Thus was set in motion the ill-fated long distance flight of the world’s largest airship, R. 101’s 777 feet long airframe carrying 54 passengers - the resultant weight compelling her to ditch four tons of water to get airborne from Cardington at 7.34 p.m. on 4 October 1930. James Leasor’s The Story of the R. 101 takes up the story:
‘Farther across the field [at Cardington], Violet Steff, the wife of Second Officer Maurice Steff, had brought their fourteen month-old daughter to see her father leave. Mrs. Steff was there with her friend, Janita Daisy Johnston, whose husband was the Navigator ... He and Steff were in the strange position of holding similar posts in both the big airships, R. 100 and R. 101, a position that arose from the general shortage of trained men of their skill and calibre ... For the Steffs, a family reason had already made the afternoon noteworthy. Their daughter has said the word “Dad” for the first time. When Maurice Steff had left for Canada in the R. 100 that july, he had shaved off his moustache, for all the crew were clean-shaven another left-over from his Navy days - and he had also made all sorts of arrangements in case anything went wrong. This time he made no such provisions at all, for the R. 101 was the biggest, safest, most modern ship in the world. Nothing could go wrong ... ’
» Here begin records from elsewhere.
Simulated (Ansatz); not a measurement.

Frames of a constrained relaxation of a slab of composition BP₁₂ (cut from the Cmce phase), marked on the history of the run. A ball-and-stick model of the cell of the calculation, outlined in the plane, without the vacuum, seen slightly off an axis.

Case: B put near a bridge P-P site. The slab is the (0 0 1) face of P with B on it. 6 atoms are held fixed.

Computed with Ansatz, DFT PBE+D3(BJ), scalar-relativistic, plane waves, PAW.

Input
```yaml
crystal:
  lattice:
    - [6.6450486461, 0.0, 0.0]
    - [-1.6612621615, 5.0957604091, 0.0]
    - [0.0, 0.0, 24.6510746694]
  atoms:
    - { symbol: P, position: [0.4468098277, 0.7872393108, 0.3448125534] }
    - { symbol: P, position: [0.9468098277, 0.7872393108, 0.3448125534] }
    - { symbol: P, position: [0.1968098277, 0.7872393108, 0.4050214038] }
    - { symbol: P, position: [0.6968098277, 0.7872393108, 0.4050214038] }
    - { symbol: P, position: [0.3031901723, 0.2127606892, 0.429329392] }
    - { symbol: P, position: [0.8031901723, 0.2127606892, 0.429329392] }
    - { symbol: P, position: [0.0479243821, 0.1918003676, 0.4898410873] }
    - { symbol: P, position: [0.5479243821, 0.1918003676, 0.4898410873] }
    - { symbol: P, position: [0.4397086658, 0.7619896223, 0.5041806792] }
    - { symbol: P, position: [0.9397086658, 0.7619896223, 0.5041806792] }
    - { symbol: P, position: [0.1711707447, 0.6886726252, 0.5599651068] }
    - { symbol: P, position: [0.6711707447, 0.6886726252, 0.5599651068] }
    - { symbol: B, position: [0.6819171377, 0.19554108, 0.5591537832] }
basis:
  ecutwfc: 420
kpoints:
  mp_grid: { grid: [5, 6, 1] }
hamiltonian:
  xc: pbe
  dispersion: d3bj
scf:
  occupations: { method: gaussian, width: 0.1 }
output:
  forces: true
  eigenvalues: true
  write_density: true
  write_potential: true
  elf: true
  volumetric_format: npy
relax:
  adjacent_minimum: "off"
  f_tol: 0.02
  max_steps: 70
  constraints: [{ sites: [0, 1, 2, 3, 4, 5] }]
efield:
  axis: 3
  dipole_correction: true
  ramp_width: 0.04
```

Rolling and pitching a few miles out of Cardington, and consequently flying very low, the R. 101 reached the coast over Hastings at around 9.30 p.m. and thence set out over the Channel.
At 02.00 hours, having crossed the Channel and passed over Poix airfield, Steff entered the R. 101’s control car as the next Officer of the Watch, the airship then being battered by a ferocious storm over the Beauvais area. And when, about five minutes later, he received a report of damage to the airship’s forward outer covers - damage that was likely to spread rapidly - he ordered a reduction in speed. Sir Peter Masefield’s history of the R. 101, To Ride the Storm, continues the story:
‘At 0207 the new watch would have barely settled down to its three hour tasks. Steff would still be occupied with his writing up of the 0200 hours Journey Log. The height and rudder coxswains would still be getting the feel of the ship. R.101 was flying at, perhaps, a little below the mean height of 1,200 feet in heavy turbulence above ground varying in height between 200 and 300 feet.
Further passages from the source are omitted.